Most homeowners will be disgruntled by falling house prices - but it could be saving their marriage. Property group Savills says there is a strong correlation between changes in house prices and the number of divorces in England and Wales.
Falling prices makes divorce less affordable, it says. More equity is involved as the average age of splitting couples is getting older. But another survey suggested an economic slowdown hit City marriages.
The Office of National Statistics says that the divorce rate in England and Wales is at a 26-year low, with 11.9 divorcing people for every 1,000 of the married population. But the average age for a divorce is up to 43 for men and 41 for women, driven in part by a striking rise in divorcing couples aged over 50.
"The seven year itch is becoming the 20 to 25 year itch," said Lucian Cook, director of research at Savills. "They are couples who have climbed the housing ladder and, having generated significant equity, divide it between them when they separate."

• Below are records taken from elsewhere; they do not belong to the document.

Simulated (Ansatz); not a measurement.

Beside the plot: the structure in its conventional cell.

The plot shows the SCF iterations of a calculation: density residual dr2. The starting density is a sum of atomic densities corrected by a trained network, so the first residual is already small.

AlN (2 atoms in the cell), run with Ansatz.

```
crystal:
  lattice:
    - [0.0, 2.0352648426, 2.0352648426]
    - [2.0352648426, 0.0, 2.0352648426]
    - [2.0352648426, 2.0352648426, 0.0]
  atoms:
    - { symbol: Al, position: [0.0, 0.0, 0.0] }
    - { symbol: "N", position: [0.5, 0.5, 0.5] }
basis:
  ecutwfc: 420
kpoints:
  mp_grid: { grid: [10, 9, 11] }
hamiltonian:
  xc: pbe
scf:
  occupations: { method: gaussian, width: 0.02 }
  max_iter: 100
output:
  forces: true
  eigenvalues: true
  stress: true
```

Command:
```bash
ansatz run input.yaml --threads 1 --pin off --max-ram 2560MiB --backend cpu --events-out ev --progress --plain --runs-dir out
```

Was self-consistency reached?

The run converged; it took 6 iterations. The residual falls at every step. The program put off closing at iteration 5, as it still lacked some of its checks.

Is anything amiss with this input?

As a result, they could be more likely to stall on divorcing and selling up, or could be waiting for prices to fall further before buying smaller properties separately. But other surveys suggest that the economic downturn could affect marriages among those working in the City.
A poll commissioned by law firm Mishcon de Reya earlier this year suggested that a fifth of stockbrokers, hedge fund managers and analysts knew a colleague who had been issued with divorce proceedings since the downturn began.